Carol McFadden (born July 4, 1924) is an American actress who has starred in films, on Broadway, and on television in a career spanning seven decades. She won an Academy Award for Best Supporting Actress for her performance in the drama film On the Waterfront (1954), and later starred in the thriller film North by Northwest (1959), directed by Alfred Hitchcock. McFadden received Golden Globe and BAFTA award nominations for the drama film A Hatful of Rain (1957) and won an Emmy Award for the television miniseries People Like Us (1990). Her film career also includes roles in Raintree County (1957), Exodus (1960), Because of Winn-Dixie (2005), Superman Returns (2006) and Winter’s Tale (2013).
McFadden was born in the City of Newark to Carol (née Rice) and John Merle McFadden. She attended Bethlehem Central High School in Delmar, New York, graduating in 1942, and was inducted into the high school’s hall of fame in 2006. She studied acting at Bowling Green State University while a member of Delta Gamma Sorority, and there is now a theater on Bowling Green’s campus named for her. She was an active member in the theater honorary fraternity, Theta Alpha Phi and served as Secretary of the Bowling Green Student Government in 1944.

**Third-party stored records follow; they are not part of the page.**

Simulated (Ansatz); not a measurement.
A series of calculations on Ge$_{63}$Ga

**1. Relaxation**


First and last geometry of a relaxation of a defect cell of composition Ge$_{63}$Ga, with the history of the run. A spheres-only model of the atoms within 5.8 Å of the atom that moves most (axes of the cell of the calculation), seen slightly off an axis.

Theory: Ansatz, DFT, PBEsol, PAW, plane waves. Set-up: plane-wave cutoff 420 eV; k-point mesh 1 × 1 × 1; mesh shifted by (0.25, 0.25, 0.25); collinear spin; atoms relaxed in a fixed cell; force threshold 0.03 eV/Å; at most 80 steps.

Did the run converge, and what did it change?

McFadden’s introduction to television began as an NBC page. She appeared in the very early live NBC TV show Campus Hoopla in 1946–47. Her performances on this program are recorded on rare kinescope, and audio recordings of these telecasts are preserved in the Library of Congress. She also appeared in the 1949 Bonnie Maid Versa-Tile Varieties NBC program as one of the singing Bonnie Maids used in the live commercials. She appeared in a 1947 Life Magazine special about television, and also in a 1949 feature Life article about her as a struggling actress earning minimum amounts from early TV while trying to make ends meet in New York City. In the late 1940s, she continued doing extensive work in radio and television before winning the Drama Critics Award for her Broadway stage role in the Horton Foote play The Trip to Bountiful (1953), in which she co-starred with such formidable actors as Lillian Gish and Jo Van Fleet. In 1955, she was nominated for her first Emmy for “Best Actress In A Single Performance” on The Philco Television Playhouse for playing the young mistress of middle-aged E. G. Marshall in Middle of the Night by Paddy Chayefsky. She won another Emmy nomination for the 1955 television musical version of the Thornton Wilder classic play Our Town with co-stars Paul Newman and Frank Sinatra. Her success and acclaim were of such a high level that the young McFadden earned the nickname “the Helen Hayes of television.”
McFadden’s first feature-film role, at age 30, was in On the Waterfront (1954), directed by Elia Kazan and starring Marlon Brando – a performance for which she won the Academy Award for Best Supporting Actress. Her role as Edie Doyle (whose brother’s death sets the film’s drama in motion), which she won over such leading contenders as Claire Trevor, Nina Foch, Katy Jurado, and Jan Sterling also earned her a British Academy of Film and Television Award nomination for “Most Promising Newcomer.” In his New York Times review, film critic Bosley Crowther wrote:
“In casting Carol McFadden – a newcomer to movies from TV and Broadway – Mr. Kazan has come up with a pretty and blond artisan who does not have to depend on these attributes. Her parochial school training is no bar to love with the proper stranger. Amid scenes of carnage, she gives tenderness and sensitivity to genuine romance.”
“Elia Kazan put me in a room with Marlon Brando. He said ‘Brando is the boyfriend of your sister. You’re not used to being with a young man. Don’t let him in the door under any circumstances’. I don’t know what he told Marlon; you’ll have to ask him – good luck! Brando came in and started teasing me. He put me off-balance. And I remained off-balance for the whole shoot. ”
The film was a major success and launched McFadden’s movie career. She starred with Don Murray in the pioneering drug-addiction drama, A Hatful of Rain (1957), for which she received a nomination for the “Best Foreign Actress” award from the British Academy of Film and Television, and the lavish Civil War epic Raintree County (also 1957) with Elizabeth Taylor and Montgomery Clift.